Northridge Metrolink redevelopment still in the works
The Northridge Metrolink Station has been undergoing a potential redevelopment over the past few years with discussion of relocation or enhancement of the existing site.
The diversity of CSUN students and the university being primarily a commuter school allows students from all different backgrounds to have a chance to engage with the university at different times according to their schedules. However, the public transit system isn’t always so up to par with these aspects.
“Not all stations are created equal,” Francesca Varga, director of Government and Community Relations at CSUN, said. “We didn’t have the transit options we needed for students on campus. We want the students to get involved and the needs that they have expressed were taken to Metro and a kind of perfect synergy worked out as a result.”

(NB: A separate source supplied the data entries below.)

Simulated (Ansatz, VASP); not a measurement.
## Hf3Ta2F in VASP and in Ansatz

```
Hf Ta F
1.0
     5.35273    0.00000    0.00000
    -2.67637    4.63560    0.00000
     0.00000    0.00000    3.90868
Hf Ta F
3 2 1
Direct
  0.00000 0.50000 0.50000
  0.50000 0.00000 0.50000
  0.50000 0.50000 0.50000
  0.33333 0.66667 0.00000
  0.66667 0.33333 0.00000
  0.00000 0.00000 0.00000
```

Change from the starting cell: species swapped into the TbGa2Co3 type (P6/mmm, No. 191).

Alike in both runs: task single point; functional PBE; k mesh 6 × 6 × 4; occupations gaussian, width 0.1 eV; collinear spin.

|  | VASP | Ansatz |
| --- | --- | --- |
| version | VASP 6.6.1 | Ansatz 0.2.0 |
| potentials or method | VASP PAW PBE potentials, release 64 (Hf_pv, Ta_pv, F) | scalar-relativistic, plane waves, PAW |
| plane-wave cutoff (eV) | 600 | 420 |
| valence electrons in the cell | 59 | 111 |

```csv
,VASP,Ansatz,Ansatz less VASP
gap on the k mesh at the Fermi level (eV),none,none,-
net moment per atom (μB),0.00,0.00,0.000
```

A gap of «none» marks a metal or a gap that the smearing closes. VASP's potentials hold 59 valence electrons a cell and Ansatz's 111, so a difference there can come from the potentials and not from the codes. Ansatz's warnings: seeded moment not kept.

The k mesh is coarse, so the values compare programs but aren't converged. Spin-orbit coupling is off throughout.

The relocation of the Metrolink can possibly help increase its usage since the current station is inconvenient, according to Craig Olwert, undergraduate professor of urban studies and planning.
“I just went to a Northridge Vision meeting and they are still meeting with Metro and Metrolink to discuss relocating the station,” Olwert said. “It makes sense especially when planning the new North Valley BRT (Bus Rapid Transit) that is likely to run along major stretches of Nordhoff.”
The existing station is located near the intersection of Parthenia Street and Wilbur Avenue. CSUN is one of the main attractions of this stop, servicing a good portion of the 41,000 students that attend the university annually.
Even though CSUN shuttles meet at every Metro stop along the Ventura line, the current Northridge stop is 2 miles from the actual campus and is not easily accessible to other connecting lines.
The Feasibility Study provides two alternatives: to either relocate the existing stop to the intersection of Reseda Boulevard, Parthenia Street and the Ventura Line or enhance the existing location.
“One of the key things is that the current location is not multi-module,” Vega said. “It’s not well-lit, not bike friendly.”
The relocation option would cater to the ever-expanding university as it would reduce the distance between the two locations by a mile. This still may be a strenuous walk for some students and facility, but as Reseda Boulevard is a major bus corridor, it could potentially designate a regular bus service to and from CSUN.
Reseda Boulevard is also a bustling hub of businesses, shops and dining areas that would make relocating more enticing not only for the influx of patrons, but for owners of these establishments as well.
The Feasibility Study gathered community feedback about this option and approximately 62 percent of participants favored relocation over renovation. However, the option to renovate the existing site is still up for discussion as well.
The Los Angeles County Metropolitan Transportation Authority (Metro) released a study last summer identifying redevelopment options and its accompanying benefits.
Cosmetic and infrastructure upgrades would attract additional riders and implement higher safety standards. This could potentially include a pedestrian tunnel, a new bike hub, upgraded drop-off area, an enhanced station area and platform with more shade and information as well as bike lanes.
The input of students is very important to this decision. One way they plan on getting students involved is by distributing surveys at the beginning of the semester.
“We are kicking off the North SFV BRT Project this summer and will be holding community meetings for this fall,” David Sotero, Los Angeles Metro communications manager, said. “We hope CSUN students will engage with us on this project.”